For years, the plaintiffs’ bar has crammed thousands of non-forum class members into a single action in order to more easily justify broader discovery requests, and to more quickly aggregate statutory damages. And many defendants and courts simply assumed that plaintiffs could do so. But that assumption was called into question by Bristol-Myers Squibb Co. v. Superior Court of California, a mass tort case in which the Supreme Court held that federal courts do not have specific personal jurisdiction over the nonresidents’ claims merely because resident plaintiffs “allegedly sustained the same injuries as did the nonresidents.”
Since then, many courts have limited the scope of a proposed class to residents of the state in which the federal court sits. We reported about one such case in January. More recently, the Southern District of California ruled in McCurley v. Royal Seas Cruises, Inc. that the fact that Bristol-Myers Squibb was a mass tort case does not necessarily mean that personal jurisdiction challenges cannot be made in other types of cases. Several courts within the Northern District of Illinois have also found that “specific jurisdiction depends on an affiliation between the forum and the underlying controversy” and that Bristol-Myers did not change the standard itself.
Other courts have departed from this reasoning, however, and have become preoccupied with distinguishing class actions from mass actions like Bristol-Myers Squibb. For example, the Central District of California recently denied a motion to dismiss class action claims, agreeing with the plaintiff that “Bristol-Myers applies to mass tort actions, not class actions.” Sotomayor v. Bank of Am., No. 19-0541, 2019 WL 1985115 (C.D. Cal. May 3, 2019). The plaintiff in this case sought to certify a class of “all persons throughout the United States” who received calls in a four-year span. The defendant argued that the court lacks personal jurisdiction over it for the TCPA claims of any non-California residents because the defendant did not have the required minimum contact with California in relation to calls allegedly made to those unnamed plaintiffs.

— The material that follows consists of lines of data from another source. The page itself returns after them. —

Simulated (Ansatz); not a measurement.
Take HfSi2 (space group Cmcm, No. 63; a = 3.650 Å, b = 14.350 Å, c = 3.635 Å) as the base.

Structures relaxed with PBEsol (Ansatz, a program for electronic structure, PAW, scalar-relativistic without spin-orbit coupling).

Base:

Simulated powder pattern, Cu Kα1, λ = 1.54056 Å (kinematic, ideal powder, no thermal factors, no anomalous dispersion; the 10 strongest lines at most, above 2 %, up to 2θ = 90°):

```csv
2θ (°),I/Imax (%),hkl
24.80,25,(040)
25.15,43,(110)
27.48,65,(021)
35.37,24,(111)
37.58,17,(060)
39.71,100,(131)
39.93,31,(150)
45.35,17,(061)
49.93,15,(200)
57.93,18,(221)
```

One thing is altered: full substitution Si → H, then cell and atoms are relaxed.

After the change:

The court disagreed. It held that, whereas each plaintiff in mass tort actions must represent “a real party in interest,” courts are not required to have specific jurisdiction over each unnamed class member in class actions. It reasoned that defendants in class actions as are not at risk of the same level of “unfairness” as in mass tort actions. That is so, the court found, because Federal Rule of Civil Procedure 23 requires plaintiffs to satisfy several requirements before certifying a class, which provide sufficient “due process safeguards” that are lacking in mass tort actions.
Like other courts before it, though, the Sotomayor court struggled to identify any authorities from before Bristol-Myers Squibb that explicitly barred this personal jurisdiction defense. Indeed, the two decisions it cited lend little support to its contentions; Phillips Petroleum Co. v. Shutts describes the minimum due process protection that unnamed non-resident class members must receive in order to qualify as a “class member,” and Devlin v. Scardelletti began “by clarifying that this issue does not implicate the jurisdiction of the courts.” Neither decision invalidates defendants’ jurisdictional challenge to the claims of non-forum class members.
Indeed, as the Supreme Court noted in Bristol-Myers Squibb, that ruling was a “straightforward application . . . of settled principles of personal jurisdiction.” One of these principles dates back long before the Bristol-Myers Squibb decision: “[S]pecific personal jurisdiction does not lie over a nonresident plaintiff’s claim against a defendant not subject to general jurisdiction based solely on the close relationship between that claim and a claim brought in the same case by a resident plaintiff.” See, e.g., Seiferth v. Helicopteros Atuneros, Inc., 472 F.3d 266 (5th Cir. 2006).